Deadline: 31 January 2024
The U.S. Fish and Wildlife Service is seeking applications for the Asian Elephant Conservation Fund to perpetuate healthy populations of Asian elephants in their native range by supporting the conservation programs of range states.
The Asian Elephant Conservation Fund solicits project proposals for the conservation of the Asian elephant (Elephas maximus) throughout its range. Asian elephants have disappeared from an estimated 95% of their historic range, with current wild distribution covering only 486,800 km2. Of the remaining 5% of their range, only 51% is considered wildland, with the rest impacted by agriculture, linear infrastructure, fire, and other human activities. Only 16% of these wildlands are protected and, therefore, most Asian elephants exist outside of protected areas in fragmented, human-dominated landscapes. This interface leads to human-elephant conflict, a major threat to both people and elephants. In addition to habitat loss and human-elephant conflict, poaching and the illegal trade in elephants pose significant challenges to the species. Climate change is expected to exacerbate current threats facing Asian elephants.

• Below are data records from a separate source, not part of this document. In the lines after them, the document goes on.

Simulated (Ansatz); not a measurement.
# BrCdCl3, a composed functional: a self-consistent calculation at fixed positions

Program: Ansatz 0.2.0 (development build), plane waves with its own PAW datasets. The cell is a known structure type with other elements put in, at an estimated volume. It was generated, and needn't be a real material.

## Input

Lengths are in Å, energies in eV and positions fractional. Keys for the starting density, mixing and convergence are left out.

The U.S. Fish and Wildlife Service’s (Service) mission is to work with others to conserve, protect and enhance fish, wildlife and plants and their habitats for the continuing benefit of the American people. The International Affairs Program delivers on this mission through its financial assistance programs by supporting strategic projects that deliver measurable conservation results for priority species and their habitats around the world.
Goals and Priorities
- Support of protected area and habitat restoration and management in Asian elephant ranges;
- Promote coexistence by minimizing the negative impacts of humans on Asian elephants and their habitats, address the root causes of human-elephant conflict, and develop solutions to minimize such conflict;
- Engage with local communities to gain their participation in biodiversity conservation and land-use planning, and provide sustainable and alternative livelihoods;
- Ensure effective protections across the species’ range to prevent illegal killing of Asian elephants and the illegal trade in live Asian elephants, ivory and its derivatives, and other elephant body parts;
- Enhance cooperation between the 13 range states to promote transboundary conservation of Asian elephants;
- Develop and execute elephant conservation management plans;
- Compliance with CITES and other applicable treaties and laws that prohibit or regulate the taking or trade of elephants or regulate the use and management of elephant habitat;
- Improve habitat connectivity by establishing wildlife corridors and minimizing the impacts from linear infrastructure; and
- Applied research on elephant populations and their habitats, including surveys and monitoring.
Funding Information
- Estimated Total Funding: $7,000,000
- Expected Maximum Award: $750,000
- Minimum Award: $300,000
- Expected Award Funding: $500,000
- Expected Number of Awards: It is anticipated that 10 to 25 awards will be issued this fiscal year.
Eligibility Criteria
- Eligible Applicants
- Applicants can be individuals; multi-national secretariats; foreign national and local government agencies; non-profit, non-governmental organizations; public and private institutions of higher education; U.S. territorial governments.
Guidelines for Proposed Projects
- Projects should focus on wild, rather than captive, populations of Asian elephants and occur within the range of the Asian elephant. If work is to be conducted outside of the range, the proposal should show a clear relevance to wild Asian elephant conservation.
- Project activities that emphasize data collection and status assessment should describe a direct link to management actions and include an explanation on how the lack of information has been a key limiting factor for management actions in the past.
- Applicants should clearly indicate how data generated by proposed activities will be made available to the Asian elephant conservation community.
- Applied research projects should address specific management needs and actions.
- Projects that propose prevention of damage from HEC must show that the intervention is known to be functionally effective, ethically and culturally appropriate, feasible, and perceived as effective, and the relevant stakeholders are aware of the limitations.
- Proposals should identify specific conservation actions that have a high likelihood of creating lasting benefits.
- Proposals that do not identify how actions will reduce threats or that do not demonstrate a strong link between data collection and management action will be rejected.